If an "attempt" is so far flung from reality as to be impossible does it actually make it an attempt? If the mob had been half its size, or a quarter its size, or even one person, is that still an "attempt to overthrow the government"?

Even if they'd literally walked in with their guns blazing and killed every single politician they could find, while it'd cause a ton of chaos, the government would still have elections to replace those people killed and government would continue.

2 comments

That's an extremely naive statement. Massacres of politicans are rarely followed by everything going calmly back to normal, it's much more likely to be followed by more violence, a crackdown on freedoms and liberties and a slide away from democracy.
> Massacres of politicans are rarely followed by everything going calmly back to normal

That is correct. Massacres of politicans are generally followed by military factions taking control of a country, also generally a military faction that participated in the massacre. Those are coups.

When we have massacre of politicians like the 2011 Norway attacks, we call it a domestic terrorism and throw the guilty into jail, and then everything goes mostly calmly back to normal. The risk that those actually succeed in changing the government of a democracy is thankfully very slim. Obviously they are still very horrible acts.
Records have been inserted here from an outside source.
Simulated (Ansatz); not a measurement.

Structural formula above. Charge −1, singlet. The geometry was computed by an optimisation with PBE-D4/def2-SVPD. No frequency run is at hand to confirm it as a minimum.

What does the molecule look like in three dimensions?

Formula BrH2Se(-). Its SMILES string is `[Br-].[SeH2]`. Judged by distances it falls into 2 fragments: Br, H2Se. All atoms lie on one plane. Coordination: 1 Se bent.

How is it naive? Americans have allegiance to the Constitution, not to whoever happens to be sitting in the seat of government. This is foundational to thinking of your average American.

And yeah there would probably be some nation-wide violence in response and some laws passed that would push the limits of what the Supreme Court would allow.

It doesn't mean that people would follow the idiots who did the shooting.

Polling says ~70% of Republicans, or over one third of all Americans, think the 2020 election was stolen.[0] That's a lot of people who disagree over what "allegiance to the constitution" means.

[0] https://www.washingtonpost.com/dc-md-va/2024/01/02/jan-6-pol...

Yes institutions and democracy can resist and win against a small group of armed people taking over the physical seats of the government.

But in order to win people have to agree that the act is profoundly antidemocratic and a punishable offence.

It becomes more problematic when a sizable part of the population dismisses it as a non-issue. That very fact raises the level of concern several orders of magnitude. The more people dismiss the level of severity of an act of subversion the less faith you can have that the problem will just fix itself.

So yeah, it's not a big deal, provided that we all agree it is a big deal. Otherwise it becomes a big deal.